Hsu Puts the Brain's Decision-Making Processes Under the fMRI Spotlight
Ming Hsu likes to present people with tough choices. For example:
Which of two coins - one that is perfectly balanced or one that has an unknown bias in favor of either heads or tails - would you pick to best enhance your chances in a coin flip? Your answer on this one most likely reflects how you also make certain investment decisions.
After looking at photos and reading biographies of children living at a real-life children's home in Africa you are asked to decide how to allocate food to them. Don't expect to feel entirely good about your charity, however. Hsu set up the experiment so test subjects have to choose between giving a set number of meals to one child or giving fewer meals, but to more children.
The coin question relates to what is called the Ellsberg Paradox, which has to do with aversion to ambiguity in decision-making, while the children's home dilemma came from an experiment Hsu ran while at Caltech using functional Magnetic Resonance Imaging (fMRI) to study how the brain functions during moral decision-making. As it turns out the odds in the coin flip are the same no matter which one you choose and the children's home gained a lump sum donation for food at study's end. What Hsu gained was insight into how the human brain works when asked to make difficult choices involving primal issues like risk/reward and morality.
"Behavioral economics is sort of a fusion of psychology and economics, and neuroeconomics brings in neuroscience as well." - Ming Hsu
Hsu's area of study is neuroeconomics, which is a combination of neuroscience and economics and a subset of behavioral economics. Hsu, who has a Ph.D. in Social Sciences from Caltech, is currently a Beckman Fellow and he will be joining the faculty of the Department of Economics at Illinois in the fall as an assistant professor.
"It's combining neuroscience and economics," Hsu said of his field. "Traditionally economics is formal models of decision-making, and some of it is from real-world data. Behavioral economics is sort of a fusion of psychology and economics, and neuroeconomics brings in neuroscience as well."

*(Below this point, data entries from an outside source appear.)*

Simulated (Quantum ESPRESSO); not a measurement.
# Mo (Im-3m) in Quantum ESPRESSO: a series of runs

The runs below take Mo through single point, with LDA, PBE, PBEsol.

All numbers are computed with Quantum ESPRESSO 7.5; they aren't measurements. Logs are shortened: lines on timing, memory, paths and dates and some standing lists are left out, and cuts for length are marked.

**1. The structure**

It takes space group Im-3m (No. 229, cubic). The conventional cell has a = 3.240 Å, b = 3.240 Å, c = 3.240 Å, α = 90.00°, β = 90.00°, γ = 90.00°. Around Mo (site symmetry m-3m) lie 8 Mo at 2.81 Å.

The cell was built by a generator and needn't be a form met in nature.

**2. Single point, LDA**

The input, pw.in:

Neuroeconomics is a cutting edge field in a discipline, economics, with a history of being slow to adapt to new ideas (using fMRI techniques to study economic decisions is less than a decade old). Nevertheless, and not surprisingly, the idea of looking at the brain as it deliberates questions like how to distribute food to needy children or how to invest one's money has drawn a national spotlight. Hsu's work at Caltech has been written about in the Wall Street Journal and was featured in a recent episode of the PBS science show Curious, aired nationally on Jan. 24.
That show focused on the experiment run by Hsu and his colleagues at Caltech involving the Canaan's Children's Home in Uganda. Test subjects were put into a headscanning magnet and made donation decisions by pushing one of four colored buttons to move a ball on a screen to one of the donation options. Hsu calls it a distributive justice experiment.
"They have a decision whether to donate more money in total to the kids or to be more equitable in their distribution," Hsu said. "So you can imagine 'I can give 24 meals to one kid or 10 each to two.' In one case you are giving more in the sum and then the second case you are being more equitable and you are giving to more kids, but the total is less."
Hsu said they varied the donations so that there was a tension between being equitable and donating the largest amount possible to the children.
"We can vary these numbers to see what your aversion to inequity is and see what brain areas are responding to issues of equity and efficiency," he said.